Friday 17 December 2010

Coase's big idea

The 2009 Nobel Prize in Economics co-winner Oliver Williamson has this to say about Ronald Coase
Ronald Coase is a seminal thinker and has a timeless message. On my reading, the essence of Coase is this: 1) push the logic of zero transaction costs to the limit; 2) study the world of positive transaction costs; 3) because hypothetical forms of economic organization are operationally irrelevant, and because all feasible forms of organization are flawed, assess alternative feasible forms of organization in a comparative institutional way; 4) because the action resides in the details, study the microanalytics of contract, contracting, and organization. That is a subtle and powerful combination of ideas and turns out to be difficult to implement. Although much of it goes against the main tradition, it has nevertheless made progressive headway in relation to, and parts have been incorporated within, orthodoxy.
For me the central message of Coase resides in the second of Williamson's points: study the world of positive transaction costs. It is only when we consider positive transaction costs that we can make sense of economic organisations. The firm is a product of having to deal with positive transaction costs. In a zero transaction cost world there would be no firms. As Foss, Lando and Thomsen (2000: 632) summarise it:
"The pure analysis of the market institution leaves almost no room for the firm (Debreu 1959). Under the assumption of a perfect set of contingent markets, as well as certain other restrictive assumptions, the model describes how markets may produce efficient outcomes. The question how organizations should be structured does not arise, because market-contracting perfectly solves all incentive and coordination issues. By assumption, firm behaviour (profit maximization) is invariant to institutional form (e.g. ownership structure). The whole economy can operate efficiently as one great system of markets, in which autonomous agents enter into very elaborate contracts with each other. However, by treating the firm itself as a black box, where internal structure, contracts, etc. disappear from the picture, there are many other issues that the theory cannot address. For example, the theory does not tell us why firms exist".
Coase changed the very way we see economic organisations. The theory of the firm for Ronald Coase, Oliver Williamson or Oliver Hart is a very different thing from that of Arthur Pigou, Lionel Robbins, Jacob Viner, Joan Robinson or Edward Chamberlin. The questions asked of the theory have changed from being about how the firm acts in the market, how it prices its outputs or how it combines its inputs, to questions about the firm's existence, boundaries and internal organisation. That is, there has been a movement away from the theory of the firm being seen as developing a component of price theory, namely issues to do with firm behaviour, to the theory being concerned with the firm as a subject in its own right.

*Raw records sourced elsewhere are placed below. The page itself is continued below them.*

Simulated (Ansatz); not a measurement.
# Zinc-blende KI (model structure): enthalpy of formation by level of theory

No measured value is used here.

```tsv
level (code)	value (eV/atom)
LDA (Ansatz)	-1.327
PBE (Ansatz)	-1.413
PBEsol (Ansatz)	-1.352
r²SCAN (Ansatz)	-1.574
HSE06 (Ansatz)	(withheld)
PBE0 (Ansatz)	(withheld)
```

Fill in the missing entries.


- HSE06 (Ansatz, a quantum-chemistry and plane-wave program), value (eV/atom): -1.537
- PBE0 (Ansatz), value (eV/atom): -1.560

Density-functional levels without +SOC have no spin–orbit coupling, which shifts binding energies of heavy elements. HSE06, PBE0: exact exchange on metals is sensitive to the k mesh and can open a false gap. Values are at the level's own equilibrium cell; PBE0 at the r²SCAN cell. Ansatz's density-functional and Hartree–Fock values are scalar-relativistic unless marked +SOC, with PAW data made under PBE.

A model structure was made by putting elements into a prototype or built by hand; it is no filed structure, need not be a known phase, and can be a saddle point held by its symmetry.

This change in questions is Coase's great contribution to the theory of the firm. He changed the path analysis of the firm went down. Coase's 1937 paper "The Nature of the Firm" was, as Hal Varian puts it, a "Big Idea". In Coase's work we see most of the main issues of the modern theory of the firm being raised together for the first time. He sets out to "discover why a firm emerges at all in a specialized exchange" - a question about the existence of the firm; he also sets out to "study the forces which determine the size of the firm" - an issue to do with the boundaries of the firm; and he inquires into the reasons for "diminishing returns to management" - issues to do with the internal organisation of the firm. It was the efforts to answer these questions that initiated the charge from seeing the theory of the firm as just part of price theory to seeing it as an important topic in its own right. Coase also provides one of the main building block for answers to these issues, the "costs of using the price mechanism" or transaction costs.

The importance of Coase (1937) stems from the fact that it was the major catalyst, albeit with a long delay, for the modern theory of the firm and the theory of economic organisations more generally. Coase notes "[t]he article was not an instant success." (Coase 1988: 23). In fact it took nearly 40 years for it to become an overnight success.

Coase, who turns 100 on the 29th of December, has a new book coming out from Palgrave Macmillan and the Institute of Economic Affairs, How China Became Capitalist, early next year. It’s coauthored with Ning Wang, an assistant professor at Arizona State. Not bad for an old guy!